The payments, which help farmers and ranchers when crop revenue or prices fall below guaranteed levels, will be enhanced as of October 2026. However, Mr. Schnitkey said there is discussion about moving up that date or offering bridge assistance.

Senate Majority Leader John Thune, South Dakota Republican, said he spoke with farmers during the August recess about congressional efforts to help them weather challenges.

“We discussed how farmers are still struggling with high input costs and depressed commodity prices, causing upside-down margins for their operations,” he said Thursday in a floor speech. “While crop yields are strong and the One Big Beautiful Bill adjusted reference prices to ensure that commodity programs more closely reflect market conditions, there’s more work to do. That includes boosting agriculture through trade opportunities and increased market access.”

The Trump administration said its recent trade deals will open markets. One deal requires Japan to increase U.S. rice imports by 75% and buy $8 billion of agricultural and crop products.

A U.S.-British deal calls for the British to buy $700 million in ethanol exports and $250 million in other farm products, including beef.

“President Trump cares deeply about those who feed America, and he is quickly working to rectify decades of unfair trading practices while simultaneously cooling inflation to lower input costs,” White House deputy press secretary Anna Kelly said. “Thanks to this president, farmers can sell more goods to consumers in the European Union, the United Kingdom, Japan, and more under fairer trade deals. President Trump will continue to open markets and level the playing field for American farmers to ensure they can sell as many made-in-America products as possible.”

Cory J. Reed, president of precision agriculture at John Deere, told investors of “positive tail winds” from trade deals and “from what we see in tax policy.”

In the meantime, it’s “not a pretty picture,” said Clark Packard, a research fellow on trade at the libertarian Cato Institute.
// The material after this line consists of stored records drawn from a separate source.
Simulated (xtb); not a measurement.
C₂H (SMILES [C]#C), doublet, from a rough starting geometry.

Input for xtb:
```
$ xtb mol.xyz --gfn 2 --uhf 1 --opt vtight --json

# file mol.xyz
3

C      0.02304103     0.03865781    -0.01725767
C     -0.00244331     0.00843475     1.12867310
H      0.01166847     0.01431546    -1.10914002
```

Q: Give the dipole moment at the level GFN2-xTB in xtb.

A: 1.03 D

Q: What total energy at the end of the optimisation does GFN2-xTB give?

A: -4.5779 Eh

“My advice for Congress and the president would be to eliminate all of the recently enacted tariffs and then look at ways to cut tariffs on other inputs that farmers and ranchers and others in the agriculture industry use,” he said, citing fertilizer and steel.

Meanwhile, soybean growers said the U.S. used to be the provider of choice for Chinese buyers. Yet those buyers are turning to sellers in Brazil because of trade tension and retaliatory tariffs.

U.S. soybeans entering China face a duty 20% higher than that charged on South American beans.

Mr. Trump, in a Truth Social post, urged China to quadruple its soybean orders. He ensured “rapid service” to meet demand.

The growers’ association said it appreciated Mr. Trump’s request, but “unfortunately for our soybean growers, China has contracted with Brazil to meet future months’ needs to avoid purchasing any soybeans from the United States.”

China has not purchased any U.S. soybeans for the months ahead as we quickly approach harvest,” the association said. “The further into the autumn we get without reaching an agreement with China on soybeans, the worse the impacts will be on U.S. soybean farmers.”

Farmers faced a similar situation with China during Mr. Trump’s first term. The tariffs and retaliation forced Washington to pay billions of dollars to bail out farmers.

“The president has decided to cause panic once again in the soybean fields of America, and the cause is, once again, tariffs on Chinese imports. This time, the duties are even higher,” said Ross Baker, a politics professor at Rutgers University. “Sadly, the American soybean farmers should have seen this coming. They must sit through the rerun of another threat to their livelihoods.”